Theater Review - Lookingglass Alice sends Alice to the rafters

Acrobatics make Lewis Carroll’s story even more twisted

Alice, Lewis Carroll’s famed sojourner down rabbit holes and through looking glasses, may be literature’s most flexible female. Endlessly bendy, she stretches, shrinks, takes tea with animals, and cheerfully accepts invitations to “Eat Me.” More importantly, since her print debut 145 years ago, Alice has accommodated the most curious of interpretations. Jefferson Airplane’s song “White Rabbit” made her an emblem of 1960s counterculture, while Tim Burton’s hit 3-D film turns her into a sword-wielding action heroine.

David Catlin, artistic director of Chicago’s Lookingglass Theatre, nearly makes her a literal contortionist to match her topsy-turvy transformations. Playing through May 2 at the Alliance Theatre, Lookingglass Alice transforms the inquisitive tween into an acrobat. Her coming-of-age journey incorporates rings, ropes and other circus apparatus. In adapting and directing the show, Catlin envisions an Alice who defies gravity, but not the spirit of Carroll’s original books.

Catlin’s own theatrical career began with Alice, back when he was a Northwestern University drama student in the mid-1980s with a young David Schwimmer. At the time, the future “Friends” star had a little cash and a lot of artistic ambition.
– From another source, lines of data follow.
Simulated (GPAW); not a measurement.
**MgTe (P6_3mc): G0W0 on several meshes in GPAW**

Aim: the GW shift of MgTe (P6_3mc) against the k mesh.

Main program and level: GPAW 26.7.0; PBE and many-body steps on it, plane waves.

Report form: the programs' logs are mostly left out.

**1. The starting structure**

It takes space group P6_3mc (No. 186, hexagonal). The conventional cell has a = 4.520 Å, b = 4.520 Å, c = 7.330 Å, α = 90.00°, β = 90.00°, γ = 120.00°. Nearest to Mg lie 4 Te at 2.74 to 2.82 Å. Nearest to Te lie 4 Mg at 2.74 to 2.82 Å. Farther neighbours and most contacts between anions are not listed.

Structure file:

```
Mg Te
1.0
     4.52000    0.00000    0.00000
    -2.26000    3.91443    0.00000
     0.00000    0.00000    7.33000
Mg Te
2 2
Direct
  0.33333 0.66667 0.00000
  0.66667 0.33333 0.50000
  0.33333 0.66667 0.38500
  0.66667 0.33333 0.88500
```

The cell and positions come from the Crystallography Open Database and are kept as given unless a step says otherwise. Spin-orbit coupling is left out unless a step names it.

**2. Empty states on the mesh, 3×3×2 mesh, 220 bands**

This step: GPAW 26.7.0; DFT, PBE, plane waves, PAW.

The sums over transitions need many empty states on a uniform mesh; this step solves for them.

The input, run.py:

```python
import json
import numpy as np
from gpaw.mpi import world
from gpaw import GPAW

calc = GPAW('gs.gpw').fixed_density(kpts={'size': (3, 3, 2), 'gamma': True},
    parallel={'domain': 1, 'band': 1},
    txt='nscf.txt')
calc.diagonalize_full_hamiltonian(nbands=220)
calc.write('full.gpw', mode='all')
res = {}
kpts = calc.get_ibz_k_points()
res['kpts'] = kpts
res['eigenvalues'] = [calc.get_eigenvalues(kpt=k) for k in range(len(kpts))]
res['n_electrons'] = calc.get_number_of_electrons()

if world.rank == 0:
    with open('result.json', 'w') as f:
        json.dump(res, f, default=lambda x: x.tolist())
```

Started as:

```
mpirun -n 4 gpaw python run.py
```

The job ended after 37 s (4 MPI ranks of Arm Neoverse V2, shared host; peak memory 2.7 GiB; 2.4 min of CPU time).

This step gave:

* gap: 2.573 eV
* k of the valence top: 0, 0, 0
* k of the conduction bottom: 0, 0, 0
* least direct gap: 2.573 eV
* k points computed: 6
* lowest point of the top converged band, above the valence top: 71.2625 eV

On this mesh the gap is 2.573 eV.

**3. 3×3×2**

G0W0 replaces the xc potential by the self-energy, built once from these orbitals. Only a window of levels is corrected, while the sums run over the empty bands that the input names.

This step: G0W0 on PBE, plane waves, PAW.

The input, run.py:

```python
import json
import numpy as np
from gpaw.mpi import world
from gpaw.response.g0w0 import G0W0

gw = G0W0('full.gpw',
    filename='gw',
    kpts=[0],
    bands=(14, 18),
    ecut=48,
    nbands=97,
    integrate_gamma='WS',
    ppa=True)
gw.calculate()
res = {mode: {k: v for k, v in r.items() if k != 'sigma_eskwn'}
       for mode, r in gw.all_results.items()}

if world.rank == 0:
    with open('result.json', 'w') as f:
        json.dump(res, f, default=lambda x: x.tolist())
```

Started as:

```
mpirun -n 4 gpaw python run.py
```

“David Schwimmer had a chunk of money – not a lot, but for a college student it was a lot – sitting in a bank account as a bar mitzvah present.” Schwimmer convinced Catlin and other classmates to take off the fall quarter of 1986 for a long process of ensemble-building and improvisation, inspired by the creative process behind Andre Gregory’s acclaimed, avant-garde Alice from 1970.

Adopting the aesthetic that all theater needs is an actor and an audience, Catlin and company’s Alice opened on Friday the 13th in February of 1987. The production replicated Wonderland with merely five actors and a handful of props. The show proved to be enough of a hit for the players to take it to the Edinburgh Fringe Festival, where fate gave the show a boost.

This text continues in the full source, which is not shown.